From Benjamin Martin's General Magazine of 1755.
Benjamin Martin (1705 - 81).
Truly a Man of the Enlightenment.
Benjamin Martin, was an English science teacher, instrument maker, and popular science author, he died on Feb 9, 1782, at the age of 75-77.
Son of John Martin he
was raised on a farmat Broadstreet, Worplesden, Surrey and apparently had little access to formal
schooling, but he read voraciously, and by the time he was in his mid-twenties,
he had started a school in Sussex, and he was soon writing textbooks of a sort
for use in his and other similar kinds of schools.
In 1729 he married Mary Lover of Chichester, and at the time
of his marriage was described as a merchant of Guildford. The couple had two
children, a daughter, Maria, and a son, Joshua Lover Martin, who joined his
father in the 1770’s to form the firm of B. Martin and Son.
Martin was tradeing at South St., Chichester, Sussex (1736-40).
In 1742, he moved to Reading, on the Thames near London, and there he published two substantial quartos. Micrographia nova (1742), about two new microscopes he had invented, one a pocket reflecting microscope.
The other was A Course of
Lectures in Natural and Experimental Philosophy (1743).
He published Benjamin Martin's General Magazine of Arts and Sciences from1755 until 1764.
Benjamin Martin ended up with a large workshop in Fleet Street which produced instruments under his name; made improvements to the microscope and wrote extensively in the field of natural philosophy.

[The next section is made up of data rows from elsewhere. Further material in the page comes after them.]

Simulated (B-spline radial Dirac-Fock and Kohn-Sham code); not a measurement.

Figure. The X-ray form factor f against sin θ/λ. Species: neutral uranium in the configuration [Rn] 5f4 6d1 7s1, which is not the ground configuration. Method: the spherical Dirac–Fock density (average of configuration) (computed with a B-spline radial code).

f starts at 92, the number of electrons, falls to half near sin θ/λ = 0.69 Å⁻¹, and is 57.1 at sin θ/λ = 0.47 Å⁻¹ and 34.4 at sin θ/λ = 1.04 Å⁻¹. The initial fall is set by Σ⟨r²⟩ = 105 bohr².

Hadley Quadrant & Visual Glasses, Two doors from Crane Court, Fleet St. (1756-9), resident in Fleet St. (1756-82),
He was Four doors East of Crane Court (1760),
The New Invented Visual Glasses, Fleet St. (1761) & 171 Fleet St. (1767-77), London.
A very close neighbour to Martin in Fleet Street was Benjamin Rackstrow on the Corner of Crane Court on the North side of Fleet St. see -
https://bathartandarchitecture.blogspot.com/2026/02/john-cheere-hoskins-hoskings-and-oliver.html
and very close to the building of the Royal Society in Crane Court.
The Young Gentleman and Lady’s Philosophy (second edition, London: 1772).
The essay is written in the form of conversations between Cleonicus, home from College for the summer, and his sister, Euphrosyne, whose lively interest in the natural sciences (“philosophy”) is impeded by her lack of access to instruction on the topic.
She has formed the plan of getting her brother to help her, and in a series of dialogues, Cleonicus introduces her to astronomy and physics, using sketches, models, and experiments. Although she frequently suggests that a new subject may be too difficult for her, her intelligence and his organized and factual instruction consistently produce firmly rooted understanding on which she builds.
This work is a rare publication in England in the 18th Century that speaks out for women’s
education, arguing that if they were given the opportunity to study the
sciences, they could excel.
He was very successful in his day but since his teaching drove his book sales, that source of income ran low.
By the early 1780s, he was bankrupt. In 1782, he was dead, possibly the result of a botched suicide.
He left no money, but he had an extensive collection of instruments, which generated a thousand pounds at the bankruptcy auction.